SUGAR FARMERS NOT AT FAULT

Publication: Key West Citizen
Printed: Thursday, May 31, 2001
Written By: Malcolm S. Wade, Jr.

Malcolm Wade is Senior Vice President of the United States Sugar Corporation.  This featured letter to the editor was written in response to the Byron Stout article, "Environmentalism's Quickly Becoming a Four-Letter Word," printed on January 17, 2001 in the Fort Myers News-Press.

Citing the need for regional government in the Florida Keys, a reader somehow links his regional problems to sugar farmers100 miles to the north. Claims that sugar farmers are somehow responsible for water problems in the Keys and Florida Bay are simply not true.
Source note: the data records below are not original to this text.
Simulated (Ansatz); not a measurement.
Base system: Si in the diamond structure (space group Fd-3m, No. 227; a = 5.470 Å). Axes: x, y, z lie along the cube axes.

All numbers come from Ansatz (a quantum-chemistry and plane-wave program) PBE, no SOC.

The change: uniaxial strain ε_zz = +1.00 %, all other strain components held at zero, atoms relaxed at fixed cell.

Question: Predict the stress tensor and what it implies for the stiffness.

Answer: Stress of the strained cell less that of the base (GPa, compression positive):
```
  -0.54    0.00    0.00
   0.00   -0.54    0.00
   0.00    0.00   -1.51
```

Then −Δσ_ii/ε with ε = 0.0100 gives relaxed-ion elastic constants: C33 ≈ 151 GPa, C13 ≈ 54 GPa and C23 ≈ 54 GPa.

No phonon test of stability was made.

The consensus among the scientific community has long been that water from the Everglades Agricultural Area plays no role in Florida Bay’s problems. Dr. Ron Jones of Florida International University, who gave expert witness testimony on the issue to the U.S. Justice Department in 1993, sated, "There is no evidence that anthropogenic nutrients, especially phosphorus, are entering Florida Bay from the agricultural and municipal areas to the North.

Dic Pettigrew, in 1995 as chairman of the Governor’s Commission For a Sustainable South Florida, said of the EAA farms, "There’s a lot of false information out in the public. We need to put it to rest. That’s not the problem impacting Florida Bay."

Farmers have dramatically reduced phosphorus levels using new on-farm water management practices and we have helped fund a series of filter marshes constructed by the Water Management District that further clean storm water before it moves into the Everglades system.

Phosphorus levels in water leaving our farms have averaged about 100 parts per billion, which is significantly lower than runoff from South Florida urban areas, including the Florida Keys. Currently, EAA farmers are the only group to be assessed taxes to clean up their runoff. Sugar farmers are paying 100 percent of the cost to clean the water leaving the farms.

In August, the District announced that phosphorus leaving sugar farms had been reduced by 55 percent—the fifth straight year that the farmers and exceeded the 25 percent reductions required by the 1994 Everglades Forever Act.

While the scientific community as a whole has embraced these findings, farmers continue to have to respond to misinformation from those who seem to be more interested in demonizing agriculture than in solving real problems.